Poem of the Week: Beachcomber by George Mackay Brown

  13 Jul '21   |  Posted by: Birlinn

Alexander McCall Smith selected George Mackay Brown‘s poem ‘Beachcomber’ for his anthology of Scottish poems, A Gathering. He writes:

George Mackay Brown wrote about Orkney, and that, of course, is very different from the world of Scotland’s western islands. Orkney is a place of cultivation as much as it is of fishing. Its history is different. Hebridean islands were in the orbit of Ireland; Orkney still feels Norse. ‘Beachcomber’ refers to a day when the harvest of the sea was exciting and exotic. Today it is plastic. And that chimes with two lines in [Brown’s] poem, ‘Hamnavoe’. The poet writes: ‘And because, under equality’s sun, / All things wear now to a common soiling . . .’ These lines might refer to the flattening effect of modern culture, where difference and colour, as well as character, are eroded by the bland and the international.

The ocean’s harvest now, as it was then, is a reflection of what we put into it. Our holiday beachcombing may now be as much litter-picking as making glinting discoveries, but the ocean still throws back at us a reflection of ourselves.

George Mackay Brown

 Monday I found a boot –
 Rust and salt leather.
 I gave it back to the sea, to dance in.

 Tuesday a spar of timber worth thirty bob.
 Next winter
 It will be a chair, a coffin, a bed.

 Wednesday a half can of Swedish spirits.
 I tilted my head.
 The shore was cold with mermaids and angels.
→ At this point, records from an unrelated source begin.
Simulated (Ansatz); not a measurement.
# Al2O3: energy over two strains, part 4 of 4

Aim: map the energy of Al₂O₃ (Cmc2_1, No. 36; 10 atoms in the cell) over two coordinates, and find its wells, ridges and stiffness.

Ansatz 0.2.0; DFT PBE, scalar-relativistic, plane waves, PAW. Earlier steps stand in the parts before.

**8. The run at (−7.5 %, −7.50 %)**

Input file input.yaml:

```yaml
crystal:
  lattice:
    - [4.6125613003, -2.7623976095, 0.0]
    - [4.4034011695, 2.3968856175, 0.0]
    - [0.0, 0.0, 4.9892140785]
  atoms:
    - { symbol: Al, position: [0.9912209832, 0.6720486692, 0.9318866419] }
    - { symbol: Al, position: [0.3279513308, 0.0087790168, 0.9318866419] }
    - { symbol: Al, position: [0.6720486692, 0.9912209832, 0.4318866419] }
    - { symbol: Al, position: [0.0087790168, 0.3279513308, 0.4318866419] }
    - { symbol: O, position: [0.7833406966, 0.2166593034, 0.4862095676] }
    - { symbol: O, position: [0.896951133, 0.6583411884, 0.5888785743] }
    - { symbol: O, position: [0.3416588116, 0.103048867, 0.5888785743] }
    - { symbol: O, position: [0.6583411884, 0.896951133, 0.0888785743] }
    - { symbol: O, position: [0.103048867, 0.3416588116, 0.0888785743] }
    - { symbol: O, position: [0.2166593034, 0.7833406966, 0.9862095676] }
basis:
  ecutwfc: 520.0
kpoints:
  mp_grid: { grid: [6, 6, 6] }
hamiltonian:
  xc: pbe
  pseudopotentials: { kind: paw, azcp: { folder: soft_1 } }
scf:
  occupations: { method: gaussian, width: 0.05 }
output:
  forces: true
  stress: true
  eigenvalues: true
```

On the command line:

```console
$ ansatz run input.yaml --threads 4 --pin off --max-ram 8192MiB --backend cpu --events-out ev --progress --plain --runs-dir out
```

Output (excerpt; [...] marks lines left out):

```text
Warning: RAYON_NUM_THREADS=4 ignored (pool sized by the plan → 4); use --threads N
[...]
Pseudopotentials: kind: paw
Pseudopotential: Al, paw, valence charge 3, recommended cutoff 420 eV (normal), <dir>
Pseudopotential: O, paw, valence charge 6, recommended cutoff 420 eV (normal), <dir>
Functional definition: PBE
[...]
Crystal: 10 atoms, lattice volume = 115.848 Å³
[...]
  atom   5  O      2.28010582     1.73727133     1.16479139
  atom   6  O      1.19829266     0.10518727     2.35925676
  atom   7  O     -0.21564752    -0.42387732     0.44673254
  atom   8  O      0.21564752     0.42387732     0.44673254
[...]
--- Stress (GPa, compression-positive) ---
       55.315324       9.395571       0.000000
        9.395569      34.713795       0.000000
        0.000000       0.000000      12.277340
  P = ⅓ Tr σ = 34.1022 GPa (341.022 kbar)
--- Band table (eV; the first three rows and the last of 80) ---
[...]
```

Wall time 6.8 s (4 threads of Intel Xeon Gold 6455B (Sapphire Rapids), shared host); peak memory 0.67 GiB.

 Thursday I got nothing, seaweed,
 A whale bone,
 Wet feet and a loud cough. 

 Friday I held a seaman’s skull,
 Sand spilling from it
 The way time is told on kirkyard stones.
 Saturday a barrel of sodden oranges.
 A Spanish ship
 Was wrecked last month at The Kame.
 Sunday, for fear of the elders,
 I sit on my bum.
 What’s heaven? A sea chest with a thousand gold coins.